A federal appeals court in Philadelphia handed a significant victory to prediction market platform Kalshi on Monday, ruling that New Jersey has no claim to regulate the platform under existing state gambling laws. Wagers on Kalshi—including those related to sports—instead fall under the federal purview of the CFTC, a panel of federal appeals judges ruled 2-1. Basically, the Garden State got told to stay in its lane while the grown-ups at the CFTC handle the real degens.

The appeals court affirmed a preliminary injunction granted last spring against New Jersey, after gambling regulators in the state sent Kalshi a cease-and-desist order. State regulators had argued Kalshi's sports-related markets were unregistered sports bets by another name; Kalshi argued they were event contracts exclusively regulated by the CFTC. New Jersey basically tried to pull a "it's just a duck" move, but the court wasn't buying it—no matter how much it quacks like a sportsbook, apparently it's actually a futures contract. We promise.

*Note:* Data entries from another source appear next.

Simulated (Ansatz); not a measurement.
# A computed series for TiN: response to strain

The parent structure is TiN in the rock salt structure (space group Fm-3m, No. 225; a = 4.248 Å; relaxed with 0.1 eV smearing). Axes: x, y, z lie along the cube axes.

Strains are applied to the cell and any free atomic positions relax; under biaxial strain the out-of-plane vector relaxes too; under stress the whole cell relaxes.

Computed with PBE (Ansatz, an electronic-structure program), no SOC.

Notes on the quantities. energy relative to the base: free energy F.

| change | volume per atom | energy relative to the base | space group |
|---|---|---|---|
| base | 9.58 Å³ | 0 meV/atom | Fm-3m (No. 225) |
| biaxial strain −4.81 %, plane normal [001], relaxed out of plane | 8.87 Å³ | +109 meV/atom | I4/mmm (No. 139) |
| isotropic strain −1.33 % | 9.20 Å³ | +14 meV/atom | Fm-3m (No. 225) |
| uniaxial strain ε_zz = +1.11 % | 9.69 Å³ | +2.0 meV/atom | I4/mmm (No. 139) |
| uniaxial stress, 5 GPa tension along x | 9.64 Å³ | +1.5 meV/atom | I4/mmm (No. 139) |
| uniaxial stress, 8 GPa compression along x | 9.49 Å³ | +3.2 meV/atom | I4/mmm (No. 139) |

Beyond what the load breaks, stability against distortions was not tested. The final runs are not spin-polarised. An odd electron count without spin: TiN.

Last April, a federal judge in New Jersey sided with Kalshi, ruling the state could not enforce a ban on the platform as the case proceeded to trial—because Kalshi was likely to succeed on the merits of its case. Now, two appellate judges have come to the same conclusion. The writing was on the wall so clearly you could read it from space, and New Jersey's legal team somehow decided to keep betting on red.

The ruling was authored by Chief Judge Michael A. Chagares, appointed to the Third Circuit Appeals Court by former President George W. Bush, and Judge David J. Porter, appointed by President Donald Trump. In one corner, Dubya's appointee. In the other corner, Trump's appointee. Together, they formed a bipartisan alliance of judges who apparently believe the CFTC should be the one telling you whether your election market is legally sound.

The sole dissenting judge, Jane R. Roth, lambasted her colleagues' decision. "The Majority holds that Kalshi's registration as a DCM and branding of its wagers as sports-event contracts are acts of alchemy that transmute its products from sports gambling to futures trading," Roth dissented. "I see Kalshi's actions as a performative sleight meant to obscure the reality that Kalshi's products are sports gambling." Roth was appointed to the court in 1991 by former President George H.W. Bush. Basically, Roth said the whole thing was just fancy wordplay—call a spade a "futures instrument" and suddenly it's not gambling anymore? Bold strategy, Cotton. Let's see if that plays out.

This decision is part of a larger jurisdictional battle. The Justice Department and the CFTC jointly filed lawsuits Thursday against Illinois, Arizona, and Connecticut, coming to the aid of prediction markets. The Trump administration argues the CFTC has exclusive jurisdiction to regulate sports-related wagers on platforms including Polymarket and Kalshi. It's not just New Jersey getting bodied here—three more states just got hit with the same "actually, federal law says no" energy. The CFTC is out here collecting wins like they're farming airdrops.

In Nevada, a state judge recently extended a temporary ban on Kalshi for another two weeks. The matter is widely expected to ultimately be decided by the Supreme Court. Nevada said "hold my beer" and paused for two more weeks of denial, but everyone's already looking past them to the nine justices who'll probably have the final say. Strap in, degens—this one's going all the way to the top.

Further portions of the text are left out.